Sam Hildebrand and Family

When I was writing my book Other Noted Guerrillas of the Civil War in Missouri and specifically when I was researching the chapter on infamous guerrilla Sam Hildebrand, one of the most surprising things I found out about the man had nothing to do with his Civil War exploits but instead pertained to his family heritage. I was surprised to learn that his great great grandfather, John Hildebrand, was the very first white man to settle away from the early French villages in what later became Missouri. In 1774, he settled on Saline Creek south of St. Louis in the area that later became Jefferson County. I found it rather amazing that there were white settlers in Missouri almost fifty years before statehood. In fact, I was also quite amazed, while studying my own family history, to learn that my earliest ancestors in Missouri came here before statehood. Not fifty years before by any means, but still the idea that I had ancestors in Missouri (the Franklin County area) as early as the 1810s was certainly surprising. So, I guess that's why I identify so strongly with the Ozarks. At least one branch of my family has been here for almost 200 years, and the other branches weren't far behind.
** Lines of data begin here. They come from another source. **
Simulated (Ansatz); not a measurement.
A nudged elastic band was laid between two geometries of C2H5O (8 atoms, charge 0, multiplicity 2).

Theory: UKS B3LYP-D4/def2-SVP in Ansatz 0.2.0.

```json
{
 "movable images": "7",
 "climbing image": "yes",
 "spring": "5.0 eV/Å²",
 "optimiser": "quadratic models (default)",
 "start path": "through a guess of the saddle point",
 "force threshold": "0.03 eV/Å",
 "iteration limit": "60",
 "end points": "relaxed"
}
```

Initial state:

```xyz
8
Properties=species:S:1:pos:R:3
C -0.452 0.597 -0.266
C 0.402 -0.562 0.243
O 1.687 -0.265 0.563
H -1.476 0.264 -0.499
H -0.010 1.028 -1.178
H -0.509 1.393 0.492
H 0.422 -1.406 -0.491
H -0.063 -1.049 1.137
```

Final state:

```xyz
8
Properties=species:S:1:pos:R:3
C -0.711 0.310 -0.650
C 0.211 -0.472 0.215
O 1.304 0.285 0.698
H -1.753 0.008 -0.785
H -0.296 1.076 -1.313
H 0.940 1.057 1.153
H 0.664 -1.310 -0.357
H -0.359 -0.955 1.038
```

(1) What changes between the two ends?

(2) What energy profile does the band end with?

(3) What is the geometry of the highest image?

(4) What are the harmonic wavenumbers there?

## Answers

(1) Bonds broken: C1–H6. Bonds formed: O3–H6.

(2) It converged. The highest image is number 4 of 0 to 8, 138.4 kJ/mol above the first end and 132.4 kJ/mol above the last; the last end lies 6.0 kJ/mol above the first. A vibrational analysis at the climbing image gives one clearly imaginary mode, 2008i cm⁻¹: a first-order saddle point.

Wednesday, February 2, 2011

Absalom Stonecipher Humbard

There seems to be a common misconception that the Missouri guerrillas during the Civil War were little more than outlaws. Of course, that's how Union authorities tried to brand them, but the truth is that many, if not most, of the guerrillas were respected citizens before the war (or, in the case of the younger guerrillas, came from respected families). An example is Absalom S. Humbard of Jasper County. Humbard got married in Jasper County in 1856 and was an established farmer when the war came on. In the years immediately preceding the war, he was a member a group calling themselves the Minutemen who formed in Jasper County for protection against Kansas jayhawkers. Leader of the group was county judge John R. Chenault. At the outset of the war, Humbard joined the Missouri State Guard but declined to re-enlist when his initial six-month term was over. Many of the men who initially joined the State Guard did so with the limited goal of protecting their own soil, and this was true of Humbard. By the end of the six-month enlistment, though, most of them were being asked to join the Confederacy or were being otherwise expected to fight outside Missouri. Like a lot of his fellow State Guardsmen, Humbard balked at this idea and instead returned to Jasper County, where he began recruiting his own small squad. Not long afterwards he fell in with Tom Livingston and became an officer in Livingston's command. Although officially affiliated with Standwatie's Cherokee Indian regiment as part of the Confederate army, Livingston's men were usually referred to as a guerillas. At one point during the war, Humbard was taken prisoner and held at Springfield for six weeks. At the end of the war, he moved to Texas and became a prominent farmer. Humbard's story is probably more typical of the Missouri guerrillas than that of the men we tend to hear about--men like Frank and Jesse James, who became post-war outlaws.